Lockhart is probably best remembered for his role in steering the White House through the Monica Lewinsky scandal and impeachment proceedings.

But since then he’s built a thriving DC-based communications practice as founder and managing director of the Glover Park Group that has counted Microsoft among its clients.

He’s leaving the Glover Park Group, and he’ll be moving to Facebook’s headquarters in Palo Alto July 15. He’ll report to Marne Levine, vice president of global public policy. Facebook hired Levine a year ago, who had served as chief of staff on the National Economic Council.

“Joe’s arrival brings new skills and greater depth to our incredibly busy team. His experience building and running a press office at the White House gives him particular appreciation for the demands of a global 24-hour news cycle and the challenges of responding effectively to intense scrutiny,” said Elliot Schrage, Facebook’s current vice president of global communications, marketing and public policy in an e-mailed statement. “His experience launching and scaling a communications firm will help us as we seek to build our team and continue to offer great opportunities for growth and professional development.”

Lockhart also got some valuable and relevant experience working with controversial Silicon Valley types. In 2000, he was hired by Oracle as head of its communications team after CEO Larry Ellison admitted that he’d hired private detectives to rifle through Microsoft’s trash.

Facebook recently has had some embarrassing flubs of its own.

In May, it admitted that it had secretly hired a high-profile Washington D.C. public communications firm to plant negative stories related to privacy about Google’s Social Circle product.

The problem was that reporters weren’t buying it, and instead turned around and exposed the campaign. Dan Lyons of The Daily Beast was the reporter who broke the story about Google being the target of Facebook’s “whisper campaign.” He characterized the two former high-profile journalists involved in the incident as a couple of “Keystone Kops,” blustering around Silicon Valley.

The two former journalists were Jim Goldman of CNBC and John Mercurio of The Hotline, who were working on the campaign for Burson-Marstellar.

In addition to that incident, Facebook keeps rolling out new features like its facial recognition technology without giving much notice to its users, seeding general confusion
and undermining trust in the platform.

One report claims that Facebook is losing users — to a tune of six million in May alone in the United States, and 100,000 in the United Kingdom.

But Facebook disputes those numbers. And as a BBC report notes, usage of the social networking system is actually growing around the world both in terms of the number of people using it, and the time they spend on it.

In all, almost 700 million people use it — most of them outside of the United States.

Facebook has been all about pushing the envelope in defining what privacy means in the digital era.
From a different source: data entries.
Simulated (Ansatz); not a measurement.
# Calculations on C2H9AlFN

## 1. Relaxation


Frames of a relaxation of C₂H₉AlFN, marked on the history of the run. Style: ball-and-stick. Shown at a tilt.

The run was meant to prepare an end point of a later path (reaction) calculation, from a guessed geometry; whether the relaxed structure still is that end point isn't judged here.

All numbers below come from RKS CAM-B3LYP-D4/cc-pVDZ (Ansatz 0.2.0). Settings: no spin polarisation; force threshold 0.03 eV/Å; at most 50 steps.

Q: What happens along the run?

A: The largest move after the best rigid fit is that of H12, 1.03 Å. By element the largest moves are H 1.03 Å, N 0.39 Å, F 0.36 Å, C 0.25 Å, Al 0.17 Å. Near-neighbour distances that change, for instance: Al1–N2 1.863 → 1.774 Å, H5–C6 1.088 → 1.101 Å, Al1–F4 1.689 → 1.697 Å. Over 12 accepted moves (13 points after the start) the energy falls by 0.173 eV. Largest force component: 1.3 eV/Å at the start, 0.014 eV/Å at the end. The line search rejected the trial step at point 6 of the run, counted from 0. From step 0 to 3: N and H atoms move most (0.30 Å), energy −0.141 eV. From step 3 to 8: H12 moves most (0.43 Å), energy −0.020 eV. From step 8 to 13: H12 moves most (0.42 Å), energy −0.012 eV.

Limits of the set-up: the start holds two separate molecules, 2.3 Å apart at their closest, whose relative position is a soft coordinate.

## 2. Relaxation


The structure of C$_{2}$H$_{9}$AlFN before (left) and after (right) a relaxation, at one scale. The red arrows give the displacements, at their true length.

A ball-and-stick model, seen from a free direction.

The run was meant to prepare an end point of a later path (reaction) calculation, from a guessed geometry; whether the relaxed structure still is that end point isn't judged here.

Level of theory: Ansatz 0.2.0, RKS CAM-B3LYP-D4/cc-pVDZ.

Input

Lockhart’s job will be to repair Facebook’s image both on Capitol Hill, where it faces intense scrutiny as legislators consider new privacy legislation, and around the world.

The ongoing problem at Facebook is that new sharing features are constantly being rolled out and users are included on a default basis without being given sufficient opportunity to consider their implications, and whether they want to use those features or not.

Lockhart’s job in doing damage control is going to be especially important as Facebook heads towards its initial public offering in 2012. It’s expected to be valued at a staggering $100 billion.

CEO Mark Zuckerberg admitted last month at the G8 meeting that he finds it impossible to communicate effectively about privacy issues.

“If it were a matter of winning debates around this stuff, I think it would be extremely hard to get the point across – about the value of the internet,” he said. “But one of the good things about the internet is that you can just build something, and people will choose to use it or not, and so that’s how we win debates.”

Lockhart is the latest of a group of high-profile hires that Facebook has made.

Last month it hired Joel Kaplan, President Bush’s former deputy chief of staff in the White House, and Myriah Jordan who worked for Bush in the chief of staff’s office.